Forgetting about the growth differentials at the start of the euro is a deliberate attempt to minimize the role of monetary policy as the fundamental cause of the Irish and Spanish real estate bubbles. Through exclusion, De Grauwe then comes to the traditional Keynesian explanation for the credit euphoria: “Animal Spirits”; the “silly citizens’” irrational spending behavior funneled by successive waves of irrational optimism and pessimism. According to the Keynesian-interventionist doctrine, these animal spirits are the explanation for the boom-bust cycles, and consequently require tempering by "rational" governments. It is the fundamental Keynesian justification for massive government intervention in the economy through monetary and fiscal policy.
Forgetting about the growth differentials at the start of the euro project has the crucial outcome of condoning the monetary blunder of the single currency and of justifying even more state intervention on the same wrong track.
The reality is that not animal instincts, but the inflationary interest policy caused the Irish and Spanish spending spree. The introduction of the common currency provided Spanish and Irish consumers and businesses with unlimited access to cheap credit on top of their excellent economic environment and outlook. Their response was as rational as it was predictable. The Irish and the Spanish factored the artificially low interest rates into their investment calculations. The opportunity of unlimited cheap credit lead them into excessive investment in real estate. Not animal instinct, but inappropriate monetary policy lies at the basis of their calculations and buying decisions.
Differential growth rates
In substance, the current eurocrisis can be summarized to the systemic flaw that a single monetary policy for economies with highly different growth rates is not sustainable and leads to the leveling down of growth prospects. On average, the growth deficit due to the single currency can be estimated at a yearly 2 to 3%. For Spain and for Ireland particularly, the introduction of the euro caused an abrupt end to a most prosperous period of 20 years of unprecedented growth.
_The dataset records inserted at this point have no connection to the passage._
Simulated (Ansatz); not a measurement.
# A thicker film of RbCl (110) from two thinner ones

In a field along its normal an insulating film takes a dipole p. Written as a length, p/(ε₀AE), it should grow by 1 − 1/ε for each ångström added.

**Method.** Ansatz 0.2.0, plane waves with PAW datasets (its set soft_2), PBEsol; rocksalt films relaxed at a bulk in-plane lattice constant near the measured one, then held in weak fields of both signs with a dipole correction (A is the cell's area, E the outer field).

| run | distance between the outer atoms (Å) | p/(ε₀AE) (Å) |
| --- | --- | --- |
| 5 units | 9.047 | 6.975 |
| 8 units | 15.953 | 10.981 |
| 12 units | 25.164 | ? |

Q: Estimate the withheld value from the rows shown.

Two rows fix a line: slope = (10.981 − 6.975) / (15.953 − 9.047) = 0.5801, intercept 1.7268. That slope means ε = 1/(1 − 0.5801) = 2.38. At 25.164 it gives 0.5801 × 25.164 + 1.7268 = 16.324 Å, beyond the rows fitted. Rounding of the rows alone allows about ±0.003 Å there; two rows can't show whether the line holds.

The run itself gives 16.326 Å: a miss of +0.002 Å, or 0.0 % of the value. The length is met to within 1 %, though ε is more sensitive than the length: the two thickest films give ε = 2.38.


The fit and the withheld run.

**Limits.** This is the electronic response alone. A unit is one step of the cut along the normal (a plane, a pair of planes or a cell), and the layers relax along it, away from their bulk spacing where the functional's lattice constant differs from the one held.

As both a differential interest rate policy and a change of exchange rates are unfeasible in a monetary union, De Grauwe now recurs to the third instrument of monetary policy in order to contain future growth differentials. In order to control excessive credit expansion and the emergence of new bubbles, De Grauwe advocates differential reserve requirements. He proposes to impose higher reserve requirements to banks of fast-growing economies. This idea would indeed be most appropriate if only the practical realization would not presuppose restrictions on the free movement of capital. The promotion of the free movement of capital was the prime objective and justification politicians used to justify the euro project. Or how the single currency increasingly gets entangled in its own contradictions.
The very fact that renowned financial experts now take differential monetary policies into consideration indicates that even the euro-believers start to assume the harmful effects of a unitary monetary policy and that they no longer exclude differentiation. However, solutions which cause new harmful effects for the prime objective are counterproductive. Today millions of euro-citizens suffer heavily for the monetary madness of the single currency. Most deplorably, the architects of the euro project failed to provide an exit scenario as well as emergency exits for lagging or leading countries that want to leave. It is high time the responsible authorities seriously start conceiving the practical modalities of such an exit.
Sooner or later our monetary authorities will have to recognize that money creation out of thin air cannot promote sustainable growth. Their manipulation of interest rates far below the natural equilibrium level only leads to excessive debt accumulation. Interest rates are the starting point of all economic calculations. The interest level is not only conclusive in the choice between saving and consumption, but also in the choice between labor-intensive and capital intensive investments. Forging this basic measure only leads to wealth destructing distortions. Interest rates that are too low lead to savings deficits, excessive debt accumulation, excessive expulsion of labor from manufacturing processes, and to inequitable and counterproductive redistribution from savers to big spenders. The eternal dream of (nearly) free money is an illusion. The interest rate level is sustainable only if it leads to the equilibrium between saving and consumption at which every generation pays for its own consumption without coercing their heirs or other nations to pay the piper.